Sunday, January 22, 2012

I believe. Help my unbelief.

I don't pretend that my life is hard. It really isn't. However, lately I've been stretched. For a long time we waited for the right time to move to North Carolina. We are now here, and doing well in our church, thankful to finally be near some family, and making friends. These are great steps towards feeling at home.

However, as a woman, a fair part of my identity lies in my home. My house! I feel guilty saying that. I feel like my identity should be almost entirely (maybe 65%?) in the Lord, and maybe, what...35% in my family? I don't know. But at least part of how I feel, lies in my surroundings. How my house looks is how I feel. So lately I've been feeling unsettled. In between. In limbo. We've done pretty well, these last 6 months or so. But recently, we've found out that our house in Pennsylvania won't be closing when we thought. Its back on the market. This is hugely disappointing, when we thought we were finally starting take some spinning plates out of the air.

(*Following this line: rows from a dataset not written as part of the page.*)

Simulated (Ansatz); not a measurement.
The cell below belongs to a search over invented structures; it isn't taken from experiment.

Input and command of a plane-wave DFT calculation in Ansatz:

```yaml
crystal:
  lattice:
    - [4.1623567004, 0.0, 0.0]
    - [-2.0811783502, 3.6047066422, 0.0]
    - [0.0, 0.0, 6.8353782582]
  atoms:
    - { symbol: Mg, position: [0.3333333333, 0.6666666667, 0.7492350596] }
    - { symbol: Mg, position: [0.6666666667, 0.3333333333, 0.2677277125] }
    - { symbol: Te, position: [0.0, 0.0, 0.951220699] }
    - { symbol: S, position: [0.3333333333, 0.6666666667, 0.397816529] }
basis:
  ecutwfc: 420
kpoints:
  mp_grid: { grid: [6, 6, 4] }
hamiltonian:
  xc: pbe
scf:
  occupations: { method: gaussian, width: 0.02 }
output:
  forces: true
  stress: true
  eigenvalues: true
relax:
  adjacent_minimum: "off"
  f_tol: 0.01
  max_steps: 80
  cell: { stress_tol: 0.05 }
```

God asks us to thank him in ALL things. So I've thanked Him for this season in our lives that's hopefully maturing us in our faith and trust. Shann has been very encouraging to me that everything will work out. We've said maybe the Lord will work out the timing in a better way, or we'll get a better lot to put the house on. Everything works together for good, right? But not necessarily for what we think of as good. Maybe we will lose (more) money. Maybe we'll be in our apartment for longer than we thought. "Good" doesn't always mean the way I'd want it to turn out. Good probably means the testing and maturing of our faith. Sigh. :)

So I've thanked the Lord and been alternately quite stressed about the situation. A friend reminded me yesterday that I can be trusting the Lord congruently with feeling sad and frustrated. And this has helped me feel less tugged upon.

But Mark 9:24 will continue floating about me in the days to come. And that's alright.

3 comments:

Anonymous said...

Ah yes! Thus it is. I used to say, "When I get thru this...then I will be in a good place." But there is always something that follows in its place. However,I so know what you mean about your identity being tied up in your house. The Mark passage is a great place to be. Mom

Erin said...

Love you. xxxooo. Praying.

Lynne said...

I like how you sorted through your thoughts here. Always good to do... and funny, isn't it to try to assign those percentages and realize how we really are? :-) Love you!